On Sun, Aug 8, 2021 at 1:09 AM Robert Raszuk <robert@raszuk.net> wrote:
> Internet last time I checked uses IP. IP is connection less by design. So is entire Internet architecture.
> Anycast in a connection less fashion - meaning stateless - will work just fine - pretty much in all cases.
> But using connection less forwarding plane and transporting connection oriented protocols (like TCP) only works between solid anchors (read endpoints).

The entire idea that there are any "solid" anchors on the Internet
kinda defeats the purpose of the Internet, doesn't it?

We're now accustomed to the Internet where the _packet_flows_ are
kinda stable.  This is how it works, in practice, 95% of the time b/c
of giant intercontinental fiber lines, b/c ISPs have their SLAs, etc.

This is probably the shiny moment in time this is true, but it's not
supposed to stay for much longer, in part because the ISPs are
merging, the controlling entities want some control over that,
peerings break, but mainly because it was never supposed to go this
way, since the Internet is _inherently_peer_to_peer_, with no
guarantee over the paths, with no SLAs over the paths and the RTTs.

It's not the anycast that doesn't meet the concept of long-living
stable connections, it's the concept of stable connections that
doesn't fit into the architecture of the Internet.


> And this is not only about flow label and hashing. Internet routing continues to churn. Every second routing may decide for you to prefer some other BGP path and your anycast destination may end up in different destination naturally only by following the destination routing paradigm.

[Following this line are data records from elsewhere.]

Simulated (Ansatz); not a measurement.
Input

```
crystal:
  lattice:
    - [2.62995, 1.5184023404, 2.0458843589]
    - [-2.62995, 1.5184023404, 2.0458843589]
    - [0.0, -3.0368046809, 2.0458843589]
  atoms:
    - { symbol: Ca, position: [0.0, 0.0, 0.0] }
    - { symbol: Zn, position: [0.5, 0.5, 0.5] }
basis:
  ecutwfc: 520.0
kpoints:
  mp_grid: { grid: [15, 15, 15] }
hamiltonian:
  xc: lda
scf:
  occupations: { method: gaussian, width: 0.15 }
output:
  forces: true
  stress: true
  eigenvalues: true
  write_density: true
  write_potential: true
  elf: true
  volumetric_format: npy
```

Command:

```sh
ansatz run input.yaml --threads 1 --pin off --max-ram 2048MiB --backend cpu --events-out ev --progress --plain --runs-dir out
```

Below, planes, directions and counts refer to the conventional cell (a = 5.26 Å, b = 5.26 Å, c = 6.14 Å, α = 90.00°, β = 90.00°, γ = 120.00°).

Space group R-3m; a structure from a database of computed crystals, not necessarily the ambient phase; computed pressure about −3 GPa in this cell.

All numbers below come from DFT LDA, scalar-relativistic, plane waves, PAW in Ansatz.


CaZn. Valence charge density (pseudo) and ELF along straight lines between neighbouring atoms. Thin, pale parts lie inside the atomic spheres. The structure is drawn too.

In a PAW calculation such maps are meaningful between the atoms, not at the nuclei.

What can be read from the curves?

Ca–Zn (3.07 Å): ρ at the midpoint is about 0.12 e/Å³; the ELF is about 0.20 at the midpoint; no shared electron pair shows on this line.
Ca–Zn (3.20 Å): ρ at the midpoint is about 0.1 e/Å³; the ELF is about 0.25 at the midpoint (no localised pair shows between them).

Exactly, and you need to get your applications to be aware of that,
and not to shift this responsibility to the network which actually
bears no responsibility, in particular over that.


> PS. Of course there are more smart ways to use anycast for TCP. Those involve attracting packets only for further forwarding to the consistently selected servers/gateways.

I believe this was covered before on the thread, and I don't see any
answers here to the issues raised before.